Here’s an, er, interesting outcome of yesterday’s Kavanaugh confirmation vote: liberals are, at least on Twitter, (again) suggesting that the Senate is “broken” because small states have the same representation as large states.
Here’s Matt Yglesias,
I have an even crazier proposal.
What if instead of one house of congress that slightly overrepresents residents of small states and a second house that massively overrepresents residents of small states, maybe we should have a system that treats everyone equally? https://t.co/bIYwVLkKwB
— Matthew Yglesias (@mattyglesias) October 7, 2018
and after pushback, a follower of his replied,
ah true, you'd have to keep a ceremonial body called the Senate if you read that to mean they can't abolish the Senate
— Ian Monroe
And here’s Ken Dilanian from NBC:
It may not happen in our lifetimes, but the idea that North Dakota and New York get the same representation in the Senate has to change. “Senators representing less than half the U.S. are about to confirm a nominee opposed by most Americans” https://t.co/DAZWYT9Txg
— Ken Dilanian (@KenDilanianNBC) October 6, 2018
As a reminder, here’s Article 5 of the Constitution:
The Congress, whenever two thirds of both Houses shall deem it necessary, shall propose Amendments to this Constitution, or, on the Application of the Legislatures of two thirds of the several States, shall call a Convention for proposing Amendments, which, in either Case, shall be valid to all Intents and Purposes, as Part of this Constitution, when ratified by the Legislatures of three fourths of the several States, or by Conventions in three fourths thereof, as the one or the other Mode of Ratification may be proposed by the Congress; Provided that no Amendment which may be made prior to the Year One thousand eight hundred and eight shall in any Manner affect the first and fourth Clauses in the Ninth Section of the first Article; and that no State, without its Consent, shall be deprived of its equal Suffrage in the Senate.
So, folks, you cannot change the provision that the Senate’s members are based on states rather than proportionality, without a whole new constitution.

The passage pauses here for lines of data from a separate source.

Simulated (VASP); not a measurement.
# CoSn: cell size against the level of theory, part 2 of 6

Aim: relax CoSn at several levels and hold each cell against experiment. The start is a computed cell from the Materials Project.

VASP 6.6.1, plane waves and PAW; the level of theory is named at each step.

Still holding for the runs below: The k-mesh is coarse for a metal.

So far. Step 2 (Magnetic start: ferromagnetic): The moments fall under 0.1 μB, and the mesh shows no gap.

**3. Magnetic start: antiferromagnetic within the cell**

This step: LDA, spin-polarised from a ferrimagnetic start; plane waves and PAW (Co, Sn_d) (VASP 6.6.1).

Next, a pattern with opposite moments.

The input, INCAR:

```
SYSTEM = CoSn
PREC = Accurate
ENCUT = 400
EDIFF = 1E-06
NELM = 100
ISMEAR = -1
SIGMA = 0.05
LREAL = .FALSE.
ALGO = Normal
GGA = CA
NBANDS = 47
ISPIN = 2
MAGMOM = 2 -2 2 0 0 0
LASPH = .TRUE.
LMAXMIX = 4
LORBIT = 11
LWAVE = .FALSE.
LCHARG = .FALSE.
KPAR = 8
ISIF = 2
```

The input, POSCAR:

And, no, you cannot solve this by simply declaring that the Senate may still exist but shall have all its powers taken away from it.
It’s not going to happen.
Perhaps at some point there may be a widespread preference for a wholly new structure — for instance, a parliamentary system, which I am in general in favor of, but less keen on considering the splintering and fragmentation we’re seeing in places such as Germany. And in that case, perhaps the preference for such a system will be strong enough that the citizenry will be willing to abandon the current structure of Senate and House both. But that seems rather unlikely, doesn’t it?